Put on the spot, she agreed to go. Before she drove off, there was a final interview with her in her car. “I don’t know anything that would turn crosses like that. When he said, ‘Turn around,’ my eyes went right to that cross first thing. Upside down? It’s been right side up since we put it there. It’s in there.”

Throughout, Raymond sat there, not showing any emotion at all.

At this point, I felt I needed help. Lorraine had other commitments, but I’d been in touch with Father Andrew Calder, a part-time pastor who was recommended to me by Chip. He claimed to have experience with the demonic and was involved in some social circles of the paranormal community. After his arrival, one of his first suggestions was that we move the clients to a safe location, and do a spiritual walk-through of the home.

After they’d left, we didn’t rifle through their belongings by any means, but what was left out in the open held some surprises. Raymond’s screen name was Tiny666. The numbers 666, as many readers will know, is famous as the “number of the beast” mentioned in the Book of the Revelation of St. John the Divine, in the New Testament.

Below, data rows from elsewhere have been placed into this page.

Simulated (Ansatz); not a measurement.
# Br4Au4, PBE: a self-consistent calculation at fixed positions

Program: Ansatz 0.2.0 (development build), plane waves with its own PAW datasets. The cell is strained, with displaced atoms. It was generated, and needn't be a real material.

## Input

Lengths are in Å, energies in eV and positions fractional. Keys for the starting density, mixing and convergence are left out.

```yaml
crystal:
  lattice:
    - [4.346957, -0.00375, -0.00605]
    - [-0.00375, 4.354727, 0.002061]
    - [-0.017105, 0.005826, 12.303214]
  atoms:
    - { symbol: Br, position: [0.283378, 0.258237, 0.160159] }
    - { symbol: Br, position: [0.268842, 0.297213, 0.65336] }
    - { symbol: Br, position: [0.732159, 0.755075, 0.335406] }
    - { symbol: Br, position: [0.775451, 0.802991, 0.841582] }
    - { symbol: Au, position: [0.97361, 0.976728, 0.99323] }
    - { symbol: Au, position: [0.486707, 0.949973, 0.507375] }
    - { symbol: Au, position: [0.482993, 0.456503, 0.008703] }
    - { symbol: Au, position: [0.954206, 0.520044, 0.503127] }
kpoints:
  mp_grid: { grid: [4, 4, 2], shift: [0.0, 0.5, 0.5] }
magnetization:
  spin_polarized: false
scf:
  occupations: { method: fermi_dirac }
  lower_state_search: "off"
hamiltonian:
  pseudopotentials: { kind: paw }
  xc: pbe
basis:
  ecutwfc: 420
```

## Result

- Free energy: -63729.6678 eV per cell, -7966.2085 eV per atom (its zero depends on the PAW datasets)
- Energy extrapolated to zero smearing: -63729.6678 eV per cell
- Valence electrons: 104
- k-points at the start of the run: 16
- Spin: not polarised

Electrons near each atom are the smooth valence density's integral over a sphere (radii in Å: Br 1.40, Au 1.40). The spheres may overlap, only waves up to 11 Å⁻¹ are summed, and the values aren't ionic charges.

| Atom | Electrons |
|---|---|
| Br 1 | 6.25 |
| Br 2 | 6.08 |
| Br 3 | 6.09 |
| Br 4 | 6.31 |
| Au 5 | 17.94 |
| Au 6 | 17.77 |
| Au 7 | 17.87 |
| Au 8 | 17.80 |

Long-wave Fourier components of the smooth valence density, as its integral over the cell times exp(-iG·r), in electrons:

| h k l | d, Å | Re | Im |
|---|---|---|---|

The lights were turned off as we did the walk-through. Father Calder sensed a presence, and felt that in the dark it had gotten stronger. “Darkness is their realm,” he explained. He also described what it felt like to sense the unseen. “When I’m dealing with a demonic entity, I will get pressure. I will get stinging sensations.”

Chip had also been invited on this case; the father asked that he be brought in. As we moved through the trailer, Chip started acting very bizarrely. Because of what had happened last week in Elizabethtown, he obviously knew something demonic was up before he arrived. He seemed fine, but once inside, he got a bit crazy, talking forcefully, and faster and faster. In Katie’s room, he felt hit in the gut. The presence, he said, was rattled because we were there.

Father Caldwell agreed. “We’re all a threat to it.”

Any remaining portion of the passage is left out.